June 6, 2003
In an earlier column this year I used that old line about how golf companies don’t actually sell equipment–they sell hope.
In Scratch, the great new addition to the Eddie Caminetti series, Troon McAllister takes that joke and runs with it. He shows how a remarkable amount of hype takes advantage of the nearly childlike hopes of millions of golfers (Rugged Land; $23.95 SRP).
Caminetti himself is an otherworldly hustler, as shown in the very funny first two books about him (The Green and The Foursome). Therefore, it was probably only a matter of time before Caminetti turned his attention to the business side of golf.
This time Caminetti has some help. A CalTech physicist named Norman Standish is a recognized genius, but he knows his work is primarily based on finding flaws in others’ theories. He’s a bit depressed about it, and one of his buddies decides to cheer him up by making Standish part of a foursome for a round of golf.
It’s a Eureka moment.
The two men meet, and Standish is just persistent enough to break through Caminetti’s suspicious nature. The two men then combine their considerable talents to take on the golf ball industry, especially the folks at Medalist, the 800-pound gorilla of golf ball market share.
It’s not a fair fight.
Caminetti and Standish use a form of marketing jujitsu to create an incredible response to their new Scratch golf ball. Unlike Medalist, they don’t spend a dime buying endorsements from touring pros, or flooding golf magazines and television with advertisements.
Instead, they use two basic techniques.
First, a single golf pro begins using their ball, and startles everyone with his meteoric rise in the standings. It’s Fat Albert Auberlain, Caminetti’s caddie during the Ryder Cup, in one of the nicely done plot carryovers from The Green.
Second, they price a dozen Scratch golf balls at an even $100, twice what Medalist charges for its premium ball line.
That’s about it. Boom goes the market.
After all, if the Scratch balls cost that much, they must be really good. And besides, look at how Auberlain is playing.
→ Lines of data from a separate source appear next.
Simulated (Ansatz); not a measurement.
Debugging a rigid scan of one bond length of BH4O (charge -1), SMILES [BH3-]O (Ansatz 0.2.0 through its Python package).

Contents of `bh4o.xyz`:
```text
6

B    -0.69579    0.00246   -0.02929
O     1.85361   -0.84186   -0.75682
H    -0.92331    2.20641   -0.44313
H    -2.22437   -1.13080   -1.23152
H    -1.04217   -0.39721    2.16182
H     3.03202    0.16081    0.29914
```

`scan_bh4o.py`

The stunning success of this new competitor drives the people at Medalist nuts. They try several schemes, but nothing seems to work. Every move they make is countered by more jujitsu from Caminetti and Standish. Finally, the company president makes a fatal move. He sues the Scratch Company.
Caminetti is nothing if not confident, and so he decides to represent himself.
The trial itself is hilarious, at least from my perspective as an attorney. There’s just no way it could ever be conducted the way McAllister portrays it, but that doesn’t matter. It’s a satire, after all, and I’m not looking for slavish adherence to federal court procedure.
One unlikely but comical courtroom event follows another, and the action then shifts to a round of golf at Augusta National. The company president thinks his long-time membership gives him an advantage. Somehow he forgets that Caminetti suggested the round as a way to settle the case, and what that means.
That was a mistake, of course.
Once again McAllister shows how well he can describe a round of golf in which way too much thinking goes on.
One of the running subplots in the book also bears mention. At several places the conversation turns to why golfers love their game with such intensity. A wide range of theories are suggested and dismissed as incomplete. As the book comes to a close, Caminetti finally offers up his own theory. It touches upon man’s characteristic search for signs of hope where he can, in a far broader context than the business of selling sporting goods.
Caminetti’s insight is well worth considering and adopting. It also shows that once again McAllister accomplished a primary goal of any good satire.